Friday, December 3, 2010

History Just Got All Sillypants


What's that up in the air? Is it Spider-man from Turn Off The Dark?! Be careful of your wrists!  Oh..no...it's just Andrew Jackson's horse hanging from the fairy light rafters of the Bernard B. Jacobs Theatre West 45th Street. Be careful of your fetlocks! It's a splendid performance  - a worthy follow up to his star turn in Sam Shepard's Kicking a Dead Horse.

Ben Brantley raved about Bloody Bloody Andrew Jackson when it was at the Public. That quite possibly could have been a different show than I saw last night which was a cross between Schoolhouse Rock and South Park.



I slipped in to see the seventh President of the United States and his dead horse before BBAJ closes after the Christmas run on Broadway.  There are many interesting parallels between Jackson and current political events, but they are obscured by an unremarkable score and remarkable fairy lights.

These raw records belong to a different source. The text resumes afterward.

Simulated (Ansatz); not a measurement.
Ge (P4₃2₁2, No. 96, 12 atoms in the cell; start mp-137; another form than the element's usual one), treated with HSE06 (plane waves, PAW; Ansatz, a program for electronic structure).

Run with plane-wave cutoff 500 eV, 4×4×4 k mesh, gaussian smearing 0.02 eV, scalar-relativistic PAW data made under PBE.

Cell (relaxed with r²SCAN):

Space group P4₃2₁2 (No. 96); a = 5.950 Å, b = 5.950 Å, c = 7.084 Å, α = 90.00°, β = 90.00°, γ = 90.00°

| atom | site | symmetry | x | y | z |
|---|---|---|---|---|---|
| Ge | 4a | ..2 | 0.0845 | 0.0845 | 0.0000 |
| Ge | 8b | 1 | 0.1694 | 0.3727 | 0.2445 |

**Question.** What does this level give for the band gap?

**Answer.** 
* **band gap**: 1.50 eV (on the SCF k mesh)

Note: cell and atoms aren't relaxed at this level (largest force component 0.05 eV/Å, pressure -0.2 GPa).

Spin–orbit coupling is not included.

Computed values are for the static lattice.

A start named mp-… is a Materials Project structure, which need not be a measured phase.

Benjamin Walker, as has been mentioned many times in many medias, has a breakout role as Jackson the Indian Killer, but it was really Bryce Pinkham (below) who helped me keep my annoyance in check, both at what was happening onstage and off - the person seated to my right laughed uproariously at every joke.



Pinkham's portrayal of Black Fox, the ahistorical amalgam of many Native American elders with whom Jackson bargained and ultimately conquered, saved me from the wretchedness of situations like the Wellesley lesbo-historian in the wheelchair (didn't I see this narrator in a wheelchair before in The History Boys AND Rocky Horror done with better jokes?). Facing the onset of the Trail of Tears, Pinkham's character inhabits quiet, sincerely emotional scenes in the midst of raging faux-emo chaos. He doesn't have to say a word to get his point across. The other characters? A few million nonsensical words will do.

Pinkham, Walker, the musicians, the antler chandeliers, the opening number, these make up the best moments of BBAJ. A low moment? The Founding Fathers inexplicably dressed with ruff collars, popular some two centuries prior to Jackson. Henry Clay (also Pinkham) has some kind of fetish about mink. Why quibble about collars, ruff or fur, when the whole show is anachronistic? Look at John Calhoun, Jackson's Vice-President. Do you really need to dress him in silly clothes to make him funnier?



Bloody, Bloody Andrew Jackson, written and directed by Alex Timbers with music by Michael Friedman, will be running until January 2.